17 January 2015

Literary visitor to Australian shores: Anthony Trollope

 In this blog I've been interested in many famous citizens who made the long and dangerous trip to Australia by ship. In 1836 Charles Darwin visited Australia and wrote up the experience. Lola Montez knocked the socks off the diggers in the Victorian goldfields in 1855. Prof Louis Pasteur was supposed to arrive in Sydney in 1891 to solve the problem of rabbit plagues but he became ill at the last moment. So he sent his brilliant nephew Dr Adrien Loir instead, with a lasting impact on Australia and on the Divine Sarah Bernhardt who was also visiting. During her first tour of Australia in 1926, Anna Pavlova and her dan­cers visited Melbourne, Sydney, Brisbane and Adelaide to acclaim.

Now a book has come out that commands attention. The First Celebrity: Anthony Trollope’s Australasian Odyssey by Nigel Starck was published by Landsdown Media in 2014. As a young adult I read and loved Trollope’s novels, particularly his six Barsetshire novels. I had no idea that Anthony Trollope (1815–1882) visited Australia or that he was not young when he made the long, uncomfortable and rather dangerous trips. He spent a total of a year here in 1871-72,  and then again in 1875.

Photo of Trollope in Australia, 1871-2
Photo credit: The Conversation.

Trollope, who came with his wife Rose and staff, had two reasons to visit, one familial and one literary. Clearly they wanted to visit their younger son, Frederic, who was a sheep farmer in NSW. I don’t know why Fred’s sheep station, Mortray, was failing, nor do I know what dad thought he could do about it.

Interested in the widespread British empire, Trollope had a contract with his publishers for a book on the Australian colonies. Plus he agreed to use any material he gathered for articles in the Daily Telegraph. So all that travel on horseback was not wasted. Anthony Trollope wrote his novel Lady Anna during the year away, describing "descending mines, mixing with shearers and rouseabouts, riding his horse into the loneliness of the bush, touring lunatic asylums, exploring coast & plain by steamer & stagecoach".

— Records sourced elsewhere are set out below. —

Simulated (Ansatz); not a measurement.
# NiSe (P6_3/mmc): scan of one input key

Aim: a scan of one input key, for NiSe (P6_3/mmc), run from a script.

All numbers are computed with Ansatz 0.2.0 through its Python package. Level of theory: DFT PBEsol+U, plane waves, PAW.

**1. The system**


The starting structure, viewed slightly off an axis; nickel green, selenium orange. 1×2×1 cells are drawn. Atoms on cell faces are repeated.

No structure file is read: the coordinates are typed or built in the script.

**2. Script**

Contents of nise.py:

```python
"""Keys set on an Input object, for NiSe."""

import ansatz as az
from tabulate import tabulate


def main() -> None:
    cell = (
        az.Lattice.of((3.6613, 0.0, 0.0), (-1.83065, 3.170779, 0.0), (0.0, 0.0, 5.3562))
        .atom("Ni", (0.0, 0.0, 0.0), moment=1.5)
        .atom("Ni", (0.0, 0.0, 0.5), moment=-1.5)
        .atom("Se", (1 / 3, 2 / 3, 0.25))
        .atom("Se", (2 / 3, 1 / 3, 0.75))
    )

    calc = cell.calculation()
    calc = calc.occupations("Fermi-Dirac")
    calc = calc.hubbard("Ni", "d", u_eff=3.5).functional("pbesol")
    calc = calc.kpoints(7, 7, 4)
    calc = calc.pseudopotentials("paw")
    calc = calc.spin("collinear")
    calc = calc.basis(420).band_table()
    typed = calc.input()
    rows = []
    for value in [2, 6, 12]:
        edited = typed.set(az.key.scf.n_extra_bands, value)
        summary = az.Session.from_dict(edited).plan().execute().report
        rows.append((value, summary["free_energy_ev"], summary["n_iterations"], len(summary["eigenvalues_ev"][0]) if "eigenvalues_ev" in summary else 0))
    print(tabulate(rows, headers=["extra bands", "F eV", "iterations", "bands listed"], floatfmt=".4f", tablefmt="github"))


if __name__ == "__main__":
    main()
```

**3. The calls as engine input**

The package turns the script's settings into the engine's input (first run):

No-one travelled as much as Trollope. In August 1871 he went to Queensland and in October visited rural New South Wales. In Sydney he attended parliament, and in December he gave advice to the Legis­lat­ive Assem­bly select committee on the civil service. In Melbourne he gave a lecture to a very literate audience of 3000 on one of his favourite topics, English Prose Fiction as a Rational Amusement. In January 1872 he was in Tasmania.

Which Australian or New Zealand newspaper first published this cartoon of Trollope?
Photo credit: The Conversation.

Poor Trollope. He was constantly criticised in the Australian press and he seemed to be even less popular with his son Fred and Fred’s colleagues. Perhaps Australian journalists were too sensitive to writers coming from the Mother Land and presenting Australia in a bad light. They were wrong about Trollope, I believe. He appreciated a lot of Australian life, even acknowledging that despite Tasmania’s rather vicious convict past, he would prefer to live in Tasmania than in any other part of Australia. He always reported that Australians were energetic, friendly and helpful.

In July 1872, he left Australia aboard the SS Macedon for several months in New Zealand. Back at home in 1873 he published a two-volume book about his travels called Australia and New Zealand. His overall impression of New Zealand was positive - in the book Trollope suggested New Zealand had the potential to become a new and improved version of England. However he was less fond of the New Zealanders' propensity to get drunk. Regularly!

Trial-by-Australian-media must have failed because Trollope re-visited Australia in 1875 and wrote many articles for the Liverpool Mercury. He used his Australian experiences in two novels I have never read: Harry Heathcote of Gangoil (1874) and John Caldigate (1879). I now think these novels, alongside his books about the West Indies (1859), North America (1862) and South Africa (1878), must have proved less popular than the Trollope books I knew and loved.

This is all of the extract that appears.